Audio volume/mixing and dithering

This is an archive of a topic from NESdev BBS, taken in mid-October 2019 before a server upgrade.
View original topic
Audio volume/mixing and dithering
by on (#237349)
Regarding DSP, when attenuating audio or mixing audio (which involves attenuation and addition), should audio dithering be applied? Is seems like a similar process as bit depth reduction?
Re: Audio volume/mixing and dithering
by on (#237352)
Audio dithering is only really appropriate as part of bit depth reduction. It's approximately delta-sigma modulation on the LSbits to increase the effective bit depth at lower frequency in exchange for more noise at higher frequency.
Re: Audio volume/mixing and dithering
by on (#237353)
Dithering definitely makes a slight improvement for 8-bit output, but it's probably not worth doing for 16-bit or higher, except for very high fidelity applications.

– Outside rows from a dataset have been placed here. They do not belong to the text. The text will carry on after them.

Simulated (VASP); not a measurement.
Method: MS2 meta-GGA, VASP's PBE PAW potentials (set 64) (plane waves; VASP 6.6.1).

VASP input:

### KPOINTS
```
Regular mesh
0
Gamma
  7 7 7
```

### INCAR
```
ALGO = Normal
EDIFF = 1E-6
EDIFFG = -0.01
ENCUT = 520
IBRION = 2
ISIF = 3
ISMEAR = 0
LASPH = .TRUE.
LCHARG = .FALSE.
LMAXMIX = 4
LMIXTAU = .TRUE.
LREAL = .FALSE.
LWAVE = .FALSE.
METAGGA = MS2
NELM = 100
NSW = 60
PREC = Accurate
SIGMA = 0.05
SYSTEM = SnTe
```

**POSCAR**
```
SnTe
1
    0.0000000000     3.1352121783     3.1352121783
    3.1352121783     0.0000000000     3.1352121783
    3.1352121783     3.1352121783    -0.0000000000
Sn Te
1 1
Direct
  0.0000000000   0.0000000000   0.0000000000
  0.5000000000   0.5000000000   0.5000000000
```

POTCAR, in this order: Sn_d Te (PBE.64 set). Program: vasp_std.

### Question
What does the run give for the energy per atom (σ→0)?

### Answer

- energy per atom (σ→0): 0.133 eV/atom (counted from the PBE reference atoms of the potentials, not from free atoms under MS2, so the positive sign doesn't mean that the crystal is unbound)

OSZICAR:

Like it's a reasonable operation for Audacity to do when you're saving a file to disk (the application is entirely about audio, and overhead is drowned by disk access anyway), but for an emulator I wouldn't even bother thinking about it.
Re: Audio volume/mixing and dithering
by on (#237356)
In general high-end music production, you only dither when you need to convert your project from 32-bit float to 16 or 24 bit media targets, as a final step once all the other mastering tweaks are done. A cargo cult idea is that it makes the mix sound more "analog", which is in a sense is true since you mitigate the rounding errors which are very digital domain, but the amount of noise added (compared to tape hiss) shouldn't be noticeable.

Elsewhere... i guess the following could be a test. Are you bit depth reducing? can you hear the rounding error affect the sound as a result (in the case of audio - elsewhere, does it provide significant inaccuracies)? Is it unacceptable? If yes to all three, dithering may be a worthwhile feature.
Re: Audio volume/mixing and dithering
by on (#237357)
Some excellent explanations of dither.

My current emulator has 64-bit float DSP and 8/16-bit integer output, so I add simple TPDF dither at the final downsample. Scale and clamp rail-to-rail signal range to to +/- 32766 (or +/- 126), add two random numbers in the range +/- 0.5 and cast to int. Practical performance overhead is nil compared with resampling, and it makes an audible difference because the signal is often very quiet (headroom needed to prevent clipping and/or tracks intentionally not using full range).